By SHERRI KOLADE
HEIGHTS — In less than a week, Dearborn Heights Virtual Academy will begin accepting applications from K-12 students in Wayne County.
Under Dearborn Heights District 7, DHVA is an online public school, developed by the state and will start accepting applications on July 23.
Started in 2009, DHVA began under the state of Michigan’s Department of Education Seat-Time Waiver, a program that requires online course content to match the Michigan Grade Level Content Expectations or the Michigan Merit Curriculum, according to a Michigan Department of Education memorandum.
The online school provides students who might have trouble keeping up in class because of various reasons a second chance, DHVA Director Lynn Wietecha said.
“Students can progress at their own pace,” Wietecha said. “If you are a student who has a real hard time with chemistry, you can review a unit as many times as you want to.”
Wietecha added that in a typical high school, if a student struggles with a subject, they cannot ask the teacher to repeat the entire lecture.
“It is different from a regular high school (because the) teacher needs to move on and more curriculum needs to be covered,” Wietecha said. “One or two students who aren’t getting it can’t hold a whole class back. (Online) they have more control over their schedule. They can spend as much time in a course that they want to… not worried about a bell that rings.”
The DHVA operates 24 hours a day, 7 days a week, allowing students to attend classes online anytime that fits their schedules, Wietecha said.
“If you are in the middle of a project on geometry you don’t have to go to an English class,” she said.
Wietecha added that when the school opened in 2009, it had mixed success, but has expanded each year since and the success rate improved.
“We all learned a great deal,” Wietecha said. “We discovered students do need a lot of support and we added a tutoring program so students can come in every week. Just because the student is going to school online doesn’t mean they don’t need support from the district.”
DHVA accepts about 55 students per academic year with some fluctuation in numbers during the year.
DHVA typically turns away between 20 and 30 students each year after enrollment is full, Wietecha said.
By design, DHVA wants to keep enrollment numbers low to help give full attention to students, Wietecha said.

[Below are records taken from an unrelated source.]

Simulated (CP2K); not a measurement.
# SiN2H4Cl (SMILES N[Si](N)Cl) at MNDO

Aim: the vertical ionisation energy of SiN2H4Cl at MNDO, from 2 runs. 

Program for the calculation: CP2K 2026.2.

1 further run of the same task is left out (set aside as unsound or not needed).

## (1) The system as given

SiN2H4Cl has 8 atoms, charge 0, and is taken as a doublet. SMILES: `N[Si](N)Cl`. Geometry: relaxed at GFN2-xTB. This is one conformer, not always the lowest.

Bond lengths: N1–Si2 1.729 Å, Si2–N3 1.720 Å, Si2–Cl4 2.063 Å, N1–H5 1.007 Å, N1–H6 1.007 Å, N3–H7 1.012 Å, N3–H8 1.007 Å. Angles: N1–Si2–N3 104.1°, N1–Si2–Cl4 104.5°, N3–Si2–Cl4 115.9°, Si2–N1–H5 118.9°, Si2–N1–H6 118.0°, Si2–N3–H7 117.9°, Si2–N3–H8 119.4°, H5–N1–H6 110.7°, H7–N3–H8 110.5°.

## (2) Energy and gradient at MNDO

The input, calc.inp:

“We have a small staff and we want to be able to monitor and intervene when needed and adequately support (students),” she said.
The students also have one-one-one mentors to help them along, and frequent report card updates that include the parent or guardian on their child’s academic status.
After students are selected for the school, there isn’t allowance for slacking off, Wietecha said.
“Students think it is going to be easy and they get a very rude awakening in the first year,” Wietecha said. “Students need to be self- directed and motivated, they can’t be a procrastinator.
“Online learning is not for every student (so we) make sure they are a good candidate,” she said. “It takes a certain kind of student to be successful in an online learning environment.”